Study: Many believe data thefts can't be prevented

Lack of resources cited for difficulties in stopping data breaches

Fresh on the heels of a string of highly publicized, corporate data breaches, 63% of respondents to a new data security study said they don't believe they can prevent such breaches.

"This group came out much, much more negative than I ever expected," said Larry Ponemon, the founder and chairman of the Ponemon Institute LLC, an Elk Rapids, Mich.-based firm that looks at information and privacy management practices in business and government. "They said they're bad at detecting [breaches], but even worse at preventing [breaches]."

The 11-page study (PDF format), "National Survey on the Detection and Prevention of Data Breaches," which was released yesterday, is based on responses from 853 IT professionals, including senior executives, information security managers and others. The study was sponsored by PortAuthority Technologies Inc., a Palo Alto, Calif.-based vendor of information leak prevention software.

The study also found that 41% of respondents said their companies are not effective in enforcing data security policies because of a lack of corporate resources.

"A general frustration came out that they don't have the tools or the resources to do the job, and that these responsibilities have been pushed into their laps" but they haven't been given extra help, equipment, software or other tools, said Ponemon, who is a Computerworld.com columnist. "Somehow they're being held responsible for knowing when a breach occurs."

About 66% of the respondents said their companies use hardware or software to help detect or prevent data breaches, but the remaining respondents said their companies don't use such tools because of their high costs.

Some 16% said their companies believe that their manual security procedures are enough and that their company is not vulnerable to a data breach.

"I think a lot of these companies are completely out of control ... in protecting sensitive or confidential business information," Ponemon said. "There's a lot of room for improvement."

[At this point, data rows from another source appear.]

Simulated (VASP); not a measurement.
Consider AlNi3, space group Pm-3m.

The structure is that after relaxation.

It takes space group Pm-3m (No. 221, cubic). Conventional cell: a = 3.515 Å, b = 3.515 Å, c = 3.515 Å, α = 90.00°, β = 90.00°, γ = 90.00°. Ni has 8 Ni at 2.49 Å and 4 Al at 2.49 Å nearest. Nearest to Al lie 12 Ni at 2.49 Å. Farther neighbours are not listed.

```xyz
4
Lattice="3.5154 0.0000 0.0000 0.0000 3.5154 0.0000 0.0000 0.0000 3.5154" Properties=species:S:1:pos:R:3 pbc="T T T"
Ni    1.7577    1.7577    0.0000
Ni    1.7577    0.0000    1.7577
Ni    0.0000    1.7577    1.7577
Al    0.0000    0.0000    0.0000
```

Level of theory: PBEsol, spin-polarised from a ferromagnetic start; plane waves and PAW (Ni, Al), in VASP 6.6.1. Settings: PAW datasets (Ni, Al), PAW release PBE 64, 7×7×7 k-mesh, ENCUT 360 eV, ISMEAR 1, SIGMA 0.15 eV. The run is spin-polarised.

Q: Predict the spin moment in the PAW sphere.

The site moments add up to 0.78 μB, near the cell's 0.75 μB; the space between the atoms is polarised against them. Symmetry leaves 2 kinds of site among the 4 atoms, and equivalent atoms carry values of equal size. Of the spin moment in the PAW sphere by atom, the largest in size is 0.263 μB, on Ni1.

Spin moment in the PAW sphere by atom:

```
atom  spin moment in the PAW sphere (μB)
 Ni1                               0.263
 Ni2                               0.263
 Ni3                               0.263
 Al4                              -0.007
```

Other highlights of the study include the following:

  • 59% of those surveyed said they believe they can effectively detect a data breach using available IT tools and procedures.
  • Respondents reported a 68% probability of detecting a large data breach (of more than 10,000 data files), while they said small data breaches (fewer than 100 files) are likely to be detected only 51% of the time.

Jon Oltsik, a security analyst with Enterprise Strategy Group in Milford, Mass., said the Ponemon figures mirror statistics that have been collected by his company.

"The 41% who say they don't have the resources [to effectively fight the problem] -- that I completely believe," Oltsik said. "A lot of companies are kind of slow" in dealing with such problems, he added.

Oltsik said his data shows that the biggest risk for data breaches is the use of laptop computers, which can be easily lost or stolen.

Monitoring a company's data use policies is important, he said, but that's difficult to do because of employee training needs, turnover and other issues. "No one does that kind of stuff," he said.